For purposes of clause (ii) of subparagraph (A), an alien who has been convicted of an aggravated felony shall be considered to have been convicted of a particularly serious crime.
The Attorney General may by regulation establish additional limitations and conditions, consistent with this section, under which an alien shall be ineligible for asylum under paragraph (1).
A spouse or child (as defined in section 1101(b)(1)(A), (B), (C), (D), or (E) of this title) of an alien who is granted asylum under this subsection may, if not otherwise eligible for asylum under this section, be granted the same status as the alien if accompanying, or following to join, such alien.
An unmarried alien who seeks to accompany, or follow to join, a parent granted asylum under this subsection, and who was under 21 years of age on the date on which such parent applied for asylum under this section, shall continue to be classified as a child for purposes of this paragraph and section 1159(b)(3) of this title, if the alien attained 21 years of age after such application was filed but while it was pending.
An asylum officer (as defined in section 1225(b)(1)(E) of this title) shall have initial jurisdiction over any asylum application filed by an unaccompanied alien child (as defined in section 279(g) of title 6), regardless of whether filed in accordance with this section or section 1225(b) of this title.

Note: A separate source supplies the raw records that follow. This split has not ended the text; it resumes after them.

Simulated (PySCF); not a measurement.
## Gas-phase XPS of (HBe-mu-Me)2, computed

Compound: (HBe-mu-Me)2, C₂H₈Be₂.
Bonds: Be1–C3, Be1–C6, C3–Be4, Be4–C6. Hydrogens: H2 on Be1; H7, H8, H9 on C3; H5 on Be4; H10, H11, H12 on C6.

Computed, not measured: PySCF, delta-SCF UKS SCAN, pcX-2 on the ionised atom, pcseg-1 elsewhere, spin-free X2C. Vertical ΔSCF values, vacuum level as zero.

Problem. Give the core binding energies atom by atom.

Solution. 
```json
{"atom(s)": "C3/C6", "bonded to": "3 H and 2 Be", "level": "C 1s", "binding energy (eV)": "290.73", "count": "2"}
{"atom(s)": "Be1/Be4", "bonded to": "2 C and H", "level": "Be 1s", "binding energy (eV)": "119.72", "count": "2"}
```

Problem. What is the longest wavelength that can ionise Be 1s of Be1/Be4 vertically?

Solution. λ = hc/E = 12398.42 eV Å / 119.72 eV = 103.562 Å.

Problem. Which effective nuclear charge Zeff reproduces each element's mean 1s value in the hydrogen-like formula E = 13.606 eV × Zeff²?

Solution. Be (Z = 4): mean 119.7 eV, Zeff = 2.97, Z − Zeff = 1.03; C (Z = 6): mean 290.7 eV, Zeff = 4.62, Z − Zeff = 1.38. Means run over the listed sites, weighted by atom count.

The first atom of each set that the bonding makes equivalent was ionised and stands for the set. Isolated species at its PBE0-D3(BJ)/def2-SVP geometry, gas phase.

The Attorney General shall establish a procedure for the consideration of asylum applications filed under subsection (a). The Attorney General may require applicants to submit fingerprints and a photograph at such time and in such manner to be determined by regulation by the Attorney General.
An applicant for asylum is not entitled to employment authorization, but such authorization may be provided under regulation by the Attorney General. An applicant who is not otherwise eligible for employment authorization shall not be granted such authorization prior to 180 days after the date of filing of the application for asylum.
The Attorney General may impose fees for the consideration of an application for asylum, for employment authorization under this section, and for adjustment of status under section 1159(b) of this title. Such fees shall not exceed the Attorney General’s costs in adjudicating the applications. The Attorney General may provide for the assessment and payment of such fees over a period of time or by installments. Nothing in this paragraph shall be construed to require the Attorney General to charge fees for adjudication services provided to asylum applicants, or to limit the authority of the Attorney General to set adjudication and naturalization fees in accordance with section 1356(m) of this title.
If the Attorney General determines that an alien has knowingly made a frivolous application for asylum and the alien has received the notice under paragraph (4)(A), the alien shall be permanently ineligible for any benefits under this chapter, effective as of the date of a final determination on such application.
The provisions of this section and section 1159(b) of this title shall apply to persons physically present in the Commonwealth of the Northern Mariana Islands or arriving in the Commonwealth (whether or not at a designated port of arrival and including persons who are brought to the Commonwealth after having been interdicted in international or United States waters) only on or after January 1, 2014.
 So in original. Probably should be “sections”.
This chapter, referred to in subsec. (d)(5)(B), (6), was in the original, “this Act”, meaning act June 27, 1952, ch. 477, 66 Stat. 163, known as the Immigration and Nationality Act, which is classified principally to this chapter. For complete classification of this Act to the Code, see Short Title note set out under section 1101 of this title and Tables.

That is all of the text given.